Ted’s essays

letting go

Parents, grandparents, siblings and good friends often enable destructive bahavior. Letting go is quite difficult, but more often than not is the right answer.

The Declaration of Independence jumped into my head:
…a long train of abuses and usurpations…

We forgive, cover-for, assist, fret, lose sleep and so-on while they flit in and out of acceptable behavior.

It is a show I watched from ringside a generation ago, though then I missed darn near every clue while I struggled to make my business feed and house us all. I am one row back today, but able to play reruns in the face of similar behaviors.

Most likely, there was nothing I could do then to change the trajectory. I’m pretty sure there is nothing I can do now, but let her go.

——

Your footprints on my back are begtinning to wear.

Walk somewhere else. I will try not to care.

——

You have to choose your path.

All we are allowed is a choice of seats in the stadium.

——

Ours is not an uncommon story today. That is exactly why I am sharing it here. If you or someone you care for is enabling themselves into a muddle, help them out. Al-Anon, Narc-Anon and others have plenty of advice for enablers. Help them find it.

Here is a websearch on “enabling”, followed by a quote from the first site that came up on my list.

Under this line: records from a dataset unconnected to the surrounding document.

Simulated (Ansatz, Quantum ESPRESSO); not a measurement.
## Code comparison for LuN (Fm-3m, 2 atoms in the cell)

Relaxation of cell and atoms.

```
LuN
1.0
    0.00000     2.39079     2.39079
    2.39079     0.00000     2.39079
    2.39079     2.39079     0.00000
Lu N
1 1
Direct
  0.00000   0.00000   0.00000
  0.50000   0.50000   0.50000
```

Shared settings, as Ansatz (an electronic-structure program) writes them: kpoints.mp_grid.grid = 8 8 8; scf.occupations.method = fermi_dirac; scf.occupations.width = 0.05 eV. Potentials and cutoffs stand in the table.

https://duckduckgo.com/?q=Al-anon+enablers&t=lm&ia=web


Mothering or Enabling?

When I first came to Al-Anon, I spent a great deal of time wrestling with the term, “enabling.” I am a mother. Surely a mother’s role is to enable her children, is it not? It has been a struggle to understand, let alone accept, that the behavior I viewed as that of a good mother was actually unhealthy! All my life I have held the belief that a good mother encourages her children, fixes their problems, fights their battles and cooks and cleans for them. Surely a good mother is in service to her children.

With the help of Al-Anon, I have begun to learn that being a good mother means loving my children but also allowing them to live their lives. My children should have the right to learn life’s lessons in their time, their way. I owe them that. Doing everything for them, unintentionally or not, would do more harm than good! By placing my children’s lives ahead of my own, I was doing everyone a disservice, especially myself.

What a phenomenal moment when I realized that what I was doing for my children was actually the opposite of why I was doing it. Wow—the freedom of that weight being removed from my shoulders! Not only could I stop the exhausting experience of doing it all for everyone, but it opened the door to self-exploration by allowing my children the freedom to live their lives. I found I now had the time and desire to look at myself, take care of myself, and define myself.

Life / Art

While in the mood depicted above, I saw a potted plant of mine in ‘failure to thrive mode’ as a metaphor for moms enabling their kids. Look at this plant. It is dead. It knows it is dead. Yet its last dying breath produces offspring that looks and, barbarian that I am, tastes good.